My cell phone rang when I was at the Walgreens picking up tylenol. It was Amigo's teacher. My blood pressure and pulse rates rose immediately. "Do I need to hurry home? Is it an emergency?" No, it wasn't, but she advised me to check his jump drive for a persuasive speech he was writing. His notes contained some racist statements, she said, and I would be shocked, and the associate principal wanted to meet with us. Soon.
I bought the tylenol and didn't even bother looking for the rest. I went home, started supper, and felt the pain as my jaw stiffened with tension waiting for my wayward teen to arrive home.
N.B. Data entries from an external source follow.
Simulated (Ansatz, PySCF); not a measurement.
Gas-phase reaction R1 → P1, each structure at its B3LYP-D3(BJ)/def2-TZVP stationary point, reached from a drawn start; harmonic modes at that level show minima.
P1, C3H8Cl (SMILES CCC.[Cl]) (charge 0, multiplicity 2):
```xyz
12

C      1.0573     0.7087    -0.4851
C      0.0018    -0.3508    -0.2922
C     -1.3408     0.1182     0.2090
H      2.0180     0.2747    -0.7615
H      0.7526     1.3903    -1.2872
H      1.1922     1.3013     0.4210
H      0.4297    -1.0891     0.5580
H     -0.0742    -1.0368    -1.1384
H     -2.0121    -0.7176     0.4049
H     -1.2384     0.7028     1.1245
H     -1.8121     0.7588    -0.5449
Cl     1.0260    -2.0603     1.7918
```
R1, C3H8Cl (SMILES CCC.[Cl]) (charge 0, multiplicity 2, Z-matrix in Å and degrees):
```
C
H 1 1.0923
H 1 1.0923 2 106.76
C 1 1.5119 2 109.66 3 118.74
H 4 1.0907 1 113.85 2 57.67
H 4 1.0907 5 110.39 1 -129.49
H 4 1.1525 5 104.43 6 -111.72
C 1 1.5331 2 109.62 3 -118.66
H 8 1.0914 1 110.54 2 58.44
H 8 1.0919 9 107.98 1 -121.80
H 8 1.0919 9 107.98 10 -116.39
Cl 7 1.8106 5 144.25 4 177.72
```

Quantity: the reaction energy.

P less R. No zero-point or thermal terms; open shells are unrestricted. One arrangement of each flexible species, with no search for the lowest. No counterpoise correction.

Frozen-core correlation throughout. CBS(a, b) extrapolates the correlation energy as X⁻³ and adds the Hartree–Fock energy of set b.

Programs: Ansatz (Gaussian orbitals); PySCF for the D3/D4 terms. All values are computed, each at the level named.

The statements in his notes were negative, but vague. We had a painful but productive discussion, resulting in tears (his) and a request to go back to counseling (also his). Among other statements, I managed to read between the lines that he was still in pain from his ongoing illness, schoolwork is difficult this year, and he is exhausted. A teen with Asperger's has two strikes already in communicating: teens don't talk to their Moms (if they can help it), and teens with Asperger's have a hard time identifying their emotions, much less communicating them accurately. When he's upset, I see Amigo struggling with these two strikes magnified.
I made the appointment with the administrator. Husband and I did our homework, checking out Amigo's Internet history (yes, we do monitor his computer use) and talked with him again. When we arrived at school, I told the staff that we were afraid of being blindsided, hit with more bad news without warning. Their response? "Oh, no, no, it's just the speech and the appropriateness of the topic." Gee, people, you could have been more forthcoming on this. Our past experiences with the district have unfortunately led us to this type of paranoia.
Eventually, we discussed how difficult it is for him to filter information on a hot topic such as discrimination, disabilities, and race, no matter how much help he gets, and helped him choose a different topic for his persuasive speech. But really, the racism? I have no idea where he got it. At 6, we could ask "Where did you hear this?!" At 16? It's a lot tougher.
Blindsided. Pain and worry. That's most of my experience with my kids' schools. Good or bad, it's someone ELSE messing with your kid. One of my sons had unfortunate feelings toward some of his classmates and we had to talk that out. Good luck with Amigo.
Jenny
Posted by: Jenny | May 22, 2008 at 05:17 PM
My 17yo had some issues with this in 9th and 10th grade. It was a hanging out with the guys thing and he did not learn it from me or his father. We discussed it but I am pretty sure it went on all of ninth grade. Every bad word my boys know they learned in the hallways of public school.
Best wishes.
Posted by: JaniceNW | May 22, 2008 at 07:02 PM
Thanks for the support. There was a bomb threat at his school, so tomorrow the place will be crawling with cops and the tension will be thick. We've talked through all the precautions, and I feel safe sending him as usual. But worry...it just grows.